One community, fearing for its dead, roped off a small cemetery, to keep eclipsers from parking there.

Observers watched the glittering atmospherics, as the moon blocked out the sun, from beach chairs, from big-city rooftops, and from 11 different spacecraft, NASA said.

The sun is “our star!” one NASA expert said.

Starting about 9 a.m. Pacific time, the country was mercifully distracted from the dire news of the world, until the last remnants of the eclipse slid off the beaches of South Carolina, near Charleston, a little after 4 p.m. Eastern time.

And when it was over Monday, the weary moon, itself, went dark, entering the new “black moon” phase in its cycle.

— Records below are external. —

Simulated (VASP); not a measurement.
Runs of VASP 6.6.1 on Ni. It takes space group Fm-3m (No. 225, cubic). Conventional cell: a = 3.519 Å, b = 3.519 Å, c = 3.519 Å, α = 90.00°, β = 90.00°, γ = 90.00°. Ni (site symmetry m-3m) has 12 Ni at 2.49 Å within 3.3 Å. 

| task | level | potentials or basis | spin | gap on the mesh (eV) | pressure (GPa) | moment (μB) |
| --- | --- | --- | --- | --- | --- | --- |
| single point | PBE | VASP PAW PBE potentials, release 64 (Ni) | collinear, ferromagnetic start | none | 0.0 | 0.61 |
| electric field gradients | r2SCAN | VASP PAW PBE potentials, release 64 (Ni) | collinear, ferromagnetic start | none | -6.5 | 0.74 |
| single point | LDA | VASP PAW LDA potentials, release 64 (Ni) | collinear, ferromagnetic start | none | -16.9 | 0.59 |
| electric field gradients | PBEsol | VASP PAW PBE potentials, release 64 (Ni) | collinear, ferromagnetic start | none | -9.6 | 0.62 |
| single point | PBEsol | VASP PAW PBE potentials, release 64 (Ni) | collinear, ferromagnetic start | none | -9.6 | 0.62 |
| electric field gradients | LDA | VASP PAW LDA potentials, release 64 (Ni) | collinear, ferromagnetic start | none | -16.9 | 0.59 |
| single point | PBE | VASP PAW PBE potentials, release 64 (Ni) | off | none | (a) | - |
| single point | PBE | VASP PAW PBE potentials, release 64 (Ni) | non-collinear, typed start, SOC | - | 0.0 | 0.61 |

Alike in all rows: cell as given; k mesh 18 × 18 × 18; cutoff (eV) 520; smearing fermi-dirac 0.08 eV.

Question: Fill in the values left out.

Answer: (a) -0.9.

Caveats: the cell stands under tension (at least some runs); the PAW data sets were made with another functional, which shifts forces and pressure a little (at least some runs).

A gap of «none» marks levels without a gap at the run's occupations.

Monday morning, the anticipation was intense.

“It’s starting!” a woman on the Oregon Coast cried as the eclipse began. “It’s starting!”

On misty Fishing Rock, near the centerline of totality, in Pacific Palisades, Oregon, Perry Washington, called to his sons, “It’s about a 16th” blocked!

Then: “Oh shoot! The fog is in again.”

And a fog horn sounded in the distance.

“You can feel it!” said Julie Gess-Newsome, the dean of academic affairs at Oregon State University-Cascades, as she watched in Culver, about 200 miles inland. “It’s getting cooler. It’s starting to feel like sunset.”

In Carbondale, Illinois, about 300 miles south of Chicago, Haja Goggans, 17, who had driven more than six hours from Milwaukee, tried to hold on to the wonder in the moments afterward.

“When it was cloudy right before,” she shook her head. “Everyone was so sad. And then this little sliver appeared. It was giddy.”

She recalled the cheer that went through the crowd – Goggans herself started whooping – and the intensity of knowing everyone around her was feeling the same thing.

“The only thing we all cared about was the sun, the moon and the sky. We all were here for one reason.”

As the applause and cheers for totality died out and the sun returned, a reverent quiet fell upon the crowd.

If before totality had been a carnival, the aftermath was like an especially moving church service.

People hugged, or traded reactions in hushed, awestruck tones. More than one person’s voice choked trying to describe what they’d just seen. Most preferred not to talk at all.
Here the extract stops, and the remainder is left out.